This Business Law Prof blog discusses the Delaware Supreme Court’s recent decision in Cal. State Teachers Ret. Sys. v. Alvarez, & notes that it may have important implications Delaware derivative litigation:
Delaware encourages derivative plaintiffs to seek books and records under Section 220 before bringing a lawsuit, but that takes time. A plaintiff in another jurisdiction might simply file a lawsuit right away, and if that suit is dismissed, the dismissal can preclude the Delaware plaintiff– which only gives the Delaware plaintiff less incentive to seek books and records in the first place.

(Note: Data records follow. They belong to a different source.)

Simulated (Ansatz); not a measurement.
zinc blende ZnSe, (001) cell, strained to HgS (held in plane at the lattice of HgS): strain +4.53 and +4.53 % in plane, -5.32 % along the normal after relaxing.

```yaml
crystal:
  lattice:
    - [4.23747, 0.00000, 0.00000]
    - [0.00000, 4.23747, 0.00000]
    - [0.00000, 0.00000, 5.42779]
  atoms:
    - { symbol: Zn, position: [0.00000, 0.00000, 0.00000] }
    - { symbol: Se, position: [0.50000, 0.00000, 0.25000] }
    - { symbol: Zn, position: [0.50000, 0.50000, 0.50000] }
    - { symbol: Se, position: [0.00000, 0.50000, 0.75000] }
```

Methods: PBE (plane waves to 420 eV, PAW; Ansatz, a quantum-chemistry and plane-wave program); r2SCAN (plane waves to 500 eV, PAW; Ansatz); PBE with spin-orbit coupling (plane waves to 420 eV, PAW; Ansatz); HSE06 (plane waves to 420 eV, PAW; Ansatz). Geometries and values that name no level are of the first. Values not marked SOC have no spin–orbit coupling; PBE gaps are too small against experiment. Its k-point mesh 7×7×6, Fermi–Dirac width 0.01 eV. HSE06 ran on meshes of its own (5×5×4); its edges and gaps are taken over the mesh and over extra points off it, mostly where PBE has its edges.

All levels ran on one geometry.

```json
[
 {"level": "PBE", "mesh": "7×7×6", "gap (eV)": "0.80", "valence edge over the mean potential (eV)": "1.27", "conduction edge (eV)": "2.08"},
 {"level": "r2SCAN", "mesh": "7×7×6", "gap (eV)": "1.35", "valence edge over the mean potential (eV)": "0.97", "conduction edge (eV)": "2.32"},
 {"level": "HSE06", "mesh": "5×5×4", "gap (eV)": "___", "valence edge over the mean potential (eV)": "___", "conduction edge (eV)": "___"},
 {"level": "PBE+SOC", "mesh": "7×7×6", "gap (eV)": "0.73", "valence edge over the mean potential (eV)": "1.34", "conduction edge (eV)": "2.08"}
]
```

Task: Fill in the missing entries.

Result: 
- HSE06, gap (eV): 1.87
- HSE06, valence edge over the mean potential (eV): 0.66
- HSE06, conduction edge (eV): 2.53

Well, until now. In Cal. State Teachers Ret. Sys. v. Alvarez, (Del. 2017), that exact scenario occurred in the long-running action against Wal-Mart for violations of the foreign corrupt practices act in Mexico. While the Delaware plaintiffs sought books and records to bolster a derivative claim, federal plaintiffs in Arkansas ploughed ahead using public information, only to see their suit dismissed for failure to plead demand futility. And Delaware Chancery concluded that the Arkansas ruling was res judicata against the Delaware plaintiffs.
The Supreme Court expressed concern that constitutional due process required that – until demand futility is established – any single group of plaintiffs represents only their own interests, & not the interests of the corporation. The Court remanded the case back to the Chancery Court to consider the issue that it raised in its order – whether due process prohibits the pre-demand futility dismissal of a derivative claim from being res judicata with respect to subsequent plaintiffs.